On the other hand, a method for calculating a weight value representing the degree of correlation between the hardware event and the dynamic power consumption can be further provided, and the weight value is applied to calculation of the dynamic power consumption, so that accuracy of the dynamic power consumption is improved.

On the other hand, a hardware event screening method may also be provided in this embodiment of the present application, so as to screen out events that are more relevant to dynamic power consumption from each hardware event of the function module, and as a hardware event to be monitored, it is also beneficial to improve accuracy of dynamic power consumption calculation.

Drawings

Fig. 1 is a schematic structural diagram of a power consumption monitoring system in an embodiment of the present application.

Fig. 2 is a schematic diagram showing a structure of a processor chip to which the power consumption monitoring system is applied in the embodiment of the present application.

Fig. 3A shows a schematic structural diagram of a logic circuit of the event monitoring module in the embodiment of the present application.

Fig. 3B shows a schematic structural diagram of a logic circuit implemented by the event monitoring module in a more specific embodiment of the present application.

Fig. 4 shows a flowchart of a method for calculating a weight value of a hardware event in an embodiment of the present application.

Fig. 5 shows a flowchart of a hardware event screening method provided in an embodiment of the present application.

Fig. 6 shows a schematic diagram of an effectiveness screening procedure in an embodiment of the present application.

Fig. 7 shows a schematic diagram of a judgment process in the effectiveness screening process in the embodiment of the present application.

FIG. 8 shows a schematic diagram of a relevance screening procedure in an embodiment of the present application.

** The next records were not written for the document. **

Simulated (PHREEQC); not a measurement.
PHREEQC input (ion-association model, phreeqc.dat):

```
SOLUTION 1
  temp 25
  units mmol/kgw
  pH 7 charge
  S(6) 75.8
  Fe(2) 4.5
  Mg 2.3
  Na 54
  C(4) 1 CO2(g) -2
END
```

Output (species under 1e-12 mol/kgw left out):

Fig. 9 shows a flow chart of a method for constructing a power consumption monitoring system in the embodiment of the present application.

Fig. 10 shows a flow chart of a power consumption monitoring method in the embodiment of the present application.

Fig. 11 shows a flow chart of a power consumption adjusting method in the embodiment of the present application.

Fig. 12 shows a schematic structural diagram of a computer device in an embodiment of the present application.

Detailed Description

Based on the requirements of dynamically adjusting power consumption, testing, etc. in an integrated circuit, such as a processor chip, etc., it may be necessary to monitor the dynamic power consumption of the integrated circuit, i.e., the power consumption of the integrated circuit during operation.

In some examples, the power consumption monitoring of the integrated circuit may be an estimation or an actual measurement.

For example, dynamic power consumption estimation may be performed using a Performance Counter (PC), and the dynamic power consumption may be estimated from the value of the Performance Counter using a linear correlation between the PC value of the Performance Counter and the dynamic power consumption. However, the model used for calculation is too simple to reflect the actual operation condition well, resulting in low accuracy.

For another example, the power consumption may be monitored by using a Shunt resistor (Shunt Resistance), which is a resistor added between the power supply and the chip power supply module to directly measure the power consumption of the chip. Although direct measurement, the additional power consumption is excessive and the accuracy is not high.

In view of this, the present embodiment provides a power consumption monitoring system, which adopts a different dynamic power consumption calculation idea from the above example to overcome the above defect according to the correlation between the hardware event of the functional module with power consumption in the integrated circuit and the dynamic power consumption thereof. The following description is made by way of specific examples and drawings.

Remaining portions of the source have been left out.